The natural world has inspired artists, seekers, and thinkers for millennia, but in recent times, as the pace of life has sped up, its demands have moved us indoors. Yet nature’s capacity to lead us to important truths, to invigorate and restore our imagination and equilibrium, is infinite.
Step into Nature makes nature personal again by stimulating awareness and increasing our understanding of the environment. But being in nature doesn’t mean flying off to remote, faraway places. Nature is as close as opening your front door—and opening your heart to the sky above, the miniature gardens that push their way up between the sidewalk cracks in our cities, and the small stream just down the road.

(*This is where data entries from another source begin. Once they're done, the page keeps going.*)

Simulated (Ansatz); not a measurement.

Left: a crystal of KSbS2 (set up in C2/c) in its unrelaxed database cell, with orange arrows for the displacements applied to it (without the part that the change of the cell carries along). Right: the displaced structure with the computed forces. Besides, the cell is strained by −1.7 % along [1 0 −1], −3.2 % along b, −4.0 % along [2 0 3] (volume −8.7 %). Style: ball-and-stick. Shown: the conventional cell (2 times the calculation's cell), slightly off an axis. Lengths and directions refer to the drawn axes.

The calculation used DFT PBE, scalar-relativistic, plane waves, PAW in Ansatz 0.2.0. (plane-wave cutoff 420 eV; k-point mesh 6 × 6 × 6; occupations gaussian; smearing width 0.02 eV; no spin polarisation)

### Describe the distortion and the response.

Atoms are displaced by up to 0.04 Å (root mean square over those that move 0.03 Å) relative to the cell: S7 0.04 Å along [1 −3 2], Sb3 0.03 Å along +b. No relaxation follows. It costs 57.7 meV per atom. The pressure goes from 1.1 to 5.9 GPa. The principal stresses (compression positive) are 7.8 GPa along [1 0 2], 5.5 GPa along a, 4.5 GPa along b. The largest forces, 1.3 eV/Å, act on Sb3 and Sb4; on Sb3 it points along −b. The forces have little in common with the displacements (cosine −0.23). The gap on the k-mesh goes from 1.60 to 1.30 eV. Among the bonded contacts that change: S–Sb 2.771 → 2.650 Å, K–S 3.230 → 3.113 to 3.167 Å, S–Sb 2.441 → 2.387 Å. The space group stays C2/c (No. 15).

Patrice Vecchione demonstrates how nature can support and enhance your creative output, invigorate your curiosity, and restore your sense of connection to and love of the earth. Included throughout the book is “The Cabinet of Curiosities,” exercises and suggestions for practical and unexpected ways to stimulate your imagination, deepen your relationship with nature, and experience the harmony between creativity and the natural world.
PUBLISHERS WEEKLY
In exploring the nature of artistic creativity, Vecchione (Writing and the Spiritual Life) sees connections everywhere. A central conceit of this book is her energetic efforts to relate her walks in a park to the works of everyone from Georgia O'Keeffe to George Gershwin, demonstrating her knowledge of the artistic world, but also moving so swiftly from one idea to the next that few ideas seem fully developed. Vecchione, a creative writing and art teacher, may wish for readers to make their own connections, and to this end she sprinkles expansive writing exercises throughout the text. Clearly a poet first and a naturalist second, she frequently quotes E.E. Cummings, Walt Whitman, and other writers. When writing about encounters with the natural world, however, her inquiry feels more superficial. For instance, when she collects and dissects a seedpod, she marvels at the many layers within, but never ponders the plant's identity. Readers anticipating the intimacy with nature suggested by the book's title will find only fleeting instances of it. Even as Vecchione strays from her path, however, she leads the way to a wealth of ideas that will inspire artists working in all media.